52° F Thursday, February 9, 2012

By Debbie Moore

Ailene Bailey Kelley and fellow grads had a lot of fun during their 55-year reunion

Debbie Moore

Debbie Moore

on August 7 during Homecoming weekend. Ailene writes: The 55-year reunion for BHS Class of 1955 started out with a ride on a float in the parade.  It was hot but it was fun.  Classmates brave enough to ride were Ailene Bailey, Gerald Hanna, Fred Hoffman and wife Rebecca, Jimmie Jones, Elaine Kreitz, Richard Martin, Bobby Lee and Clara Willenberg.

After the parade, we met at the Texas Grill for lunch and more visiting.  Those present for lunch were Aileen (Bailey) Kelley, Richard and Delma Fay (Clardy) Pfeil, Gerald and Carol Hanna, Fred and Rebecca Hoffman, Jimmie and Connie Jones, John and Elaine (Kreitz) Weiss, Bobby and Joyce Lee, Richard Martin, Barry Moncure, Clara (Willenberg) Voigt, and John and Barbara Allbright. Those not able to attend were missed.

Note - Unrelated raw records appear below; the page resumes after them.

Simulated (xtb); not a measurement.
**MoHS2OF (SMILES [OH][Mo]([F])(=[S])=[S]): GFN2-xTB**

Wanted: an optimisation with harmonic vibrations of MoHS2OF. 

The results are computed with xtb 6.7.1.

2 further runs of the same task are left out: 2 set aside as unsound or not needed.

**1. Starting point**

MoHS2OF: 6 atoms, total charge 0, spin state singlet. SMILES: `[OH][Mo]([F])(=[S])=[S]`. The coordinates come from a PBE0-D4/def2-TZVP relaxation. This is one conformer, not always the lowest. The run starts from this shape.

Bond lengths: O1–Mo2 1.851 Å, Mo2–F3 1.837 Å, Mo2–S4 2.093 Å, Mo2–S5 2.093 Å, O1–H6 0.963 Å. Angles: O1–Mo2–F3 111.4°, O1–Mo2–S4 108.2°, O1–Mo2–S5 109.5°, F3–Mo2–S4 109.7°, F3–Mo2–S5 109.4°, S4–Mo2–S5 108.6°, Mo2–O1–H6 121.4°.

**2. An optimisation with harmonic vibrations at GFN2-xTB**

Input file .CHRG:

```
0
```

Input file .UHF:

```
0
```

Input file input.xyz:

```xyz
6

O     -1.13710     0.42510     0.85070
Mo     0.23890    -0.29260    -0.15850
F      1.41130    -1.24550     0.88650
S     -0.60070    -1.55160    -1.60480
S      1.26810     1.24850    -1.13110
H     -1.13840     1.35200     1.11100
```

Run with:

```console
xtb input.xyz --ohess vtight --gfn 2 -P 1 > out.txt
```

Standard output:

Also joining us for lunch were special guests Earle, April and Ephrene Weiss.  A special thanks to Earle for driving and for furnishing the trailer for our float.

A founding father returns

Word coming from the Liars Table at Maxine’s on Main has it that Jim Edwards, known as one of the founding fathers of this daily gathering, has returned to the group of distinguished gents.  His daily presence has obviously been missed.

More Leo birthdays

Friday night we celebrated the Aug. 16 birthday of chef and caterer supreme Kay Wheeler, owner of Texas Kitchen Divas.  We gathered at her home and she cooked for us.  Something seemed a bit wrong with that, but I never turn down a chance to enjoy Kay’s food.  On top of that, she sent each of us home with a care package that included her wonderful lasagna and her delicious gluten-free chicken enchiladas.  Those helping Kay celebrate were Kiersten Legge, Susan Nogues, Christine Huber, Lynette Cason, Kay Garcia McAnally, Kiley Elsworth, and Nancy Wood.

And on Monday we celebrated Nancy Wood’s Aug. 16 birthday with a surprise get-together at Ramos Restaurant.  Despite the sudden and welcomed rainstorm, lots of folks helped Nancy celebrate her special day.  Those enjoying the festivities included Karol Rice, Vick Gonzales, Martha Harris, Jeanette Condray, Nancy’s other half John, Judge Bill Weddle, Deb Viesel, Debbie Denny, Kay Wheeler, Kiersten Legge,  Lynda Miller, Jamie Damon, Dock Jackson, Caroline Parobeck, Sunny Beall, Peggy Van Blaricom, Kay Garcia McAnally, Christy Kosser, Shawn Pletsch, and Dianne Newsom.

Jamie Damon on stage

Jamie Damon told me last weekend about an upcoming play in Austin based on her life.  It seems that Rubber Repertory spent hours interviewing her about her life experiences and turned it into a unique type of play.  It is called “Biography of Physical Sensation,” but it’s not your ordinary play.

Their website says that over six months in the making, the show is an experimental biography that will be performed ON the audience.

We don’t pull the curtain off this thing until October, but here’s why you’ll want to snap up some tickets right away: there are only three weeks of performances with only 40 seats per performance.  And each of these seats promises to unlock different sensations for you to enjoy. You could easily come every night and still not experience all of the tastes, touches, smells, and sounds that will be so exuberantly distributed.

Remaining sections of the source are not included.